Some people are early adopters of technology. Not me. But I have always enjoyed being an early scavenger. Do you remember how you were listening to music in the mid-aughts? I recently uncovered a stash of mini-CDRs with mp3s on them:
I owned a weird little Philips CD player that only played mini-CDs (talk about dead ends!). You could burn 4 or 5 albums on a little disc, then take the weird little CD player into your mid-90s Geo Metro, plug one appendage into the power/cigreet lighter, plug another appendage into the tape deck, and presto! You could be listening to your favorite Amon Düül II albums that you acquired... somewhere.
You'll note the names of several mid-aughts Portland bands in which I played. All culs-de-sac as well (in several cases, due to my own financial/emotional inability to go on tour/commit to the R&R lifestyle). All great though.

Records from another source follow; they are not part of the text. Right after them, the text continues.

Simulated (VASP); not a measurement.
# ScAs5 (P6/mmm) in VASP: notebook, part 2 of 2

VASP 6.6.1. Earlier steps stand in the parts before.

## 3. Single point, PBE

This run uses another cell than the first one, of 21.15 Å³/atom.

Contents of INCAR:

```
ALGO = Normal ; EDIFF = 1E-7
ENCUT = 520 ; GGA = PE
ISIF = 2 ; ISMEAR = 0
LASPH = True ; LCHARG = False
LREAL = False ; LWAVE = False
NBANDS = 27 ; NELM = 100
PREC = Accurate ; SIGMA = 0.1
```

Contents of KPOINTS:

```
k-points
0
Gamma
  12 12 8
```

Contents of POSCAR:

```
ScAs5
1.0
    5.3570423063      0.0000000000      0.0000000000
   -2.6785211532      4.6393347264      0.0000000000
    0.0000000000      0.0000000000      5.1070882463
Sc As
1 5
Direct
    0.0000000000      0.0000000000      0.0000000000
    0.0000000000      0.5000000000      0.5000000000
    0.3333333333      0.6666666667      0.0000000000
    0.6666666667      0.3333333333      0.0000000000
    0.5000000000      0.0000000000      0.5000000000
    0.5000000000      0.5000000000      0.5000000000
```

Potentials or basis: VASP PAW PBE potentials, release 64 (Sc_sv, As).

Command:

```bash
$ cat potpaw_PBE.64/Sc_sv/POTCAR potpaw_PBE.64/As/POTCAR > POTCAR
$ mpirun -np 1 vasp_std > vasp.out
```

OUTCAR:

Ever since that weird little Philips CD player disappeared, these CDRs have basically been useless, so they've just been floating around boxes in my garage, naked, getting more and more scratched up. A wiser person would have just tossed them a decade ago, but somehow I never got rid of them. So yesterday I put them in my weird CD player that I bought on OfffrrUpp - whose main virtues are (a) being cheap, and (b) not being afraid to play any CDR, no matter how cheap or damaged - and they played. Just like that. So I've been having a weird third-wave pirated-media nostalgia experience, listening to old MP3s of, say, Ege Bamyasi, which I _had_ originally taped from my college radio station back in the 90s, but which sounded totally futuristic even then, and then I reacquired that music through the wonders of sketchy late-90s early-aughts internet, and now I'm in the future feeling nostalgia for multiple backwards vestigial technologies. What a world.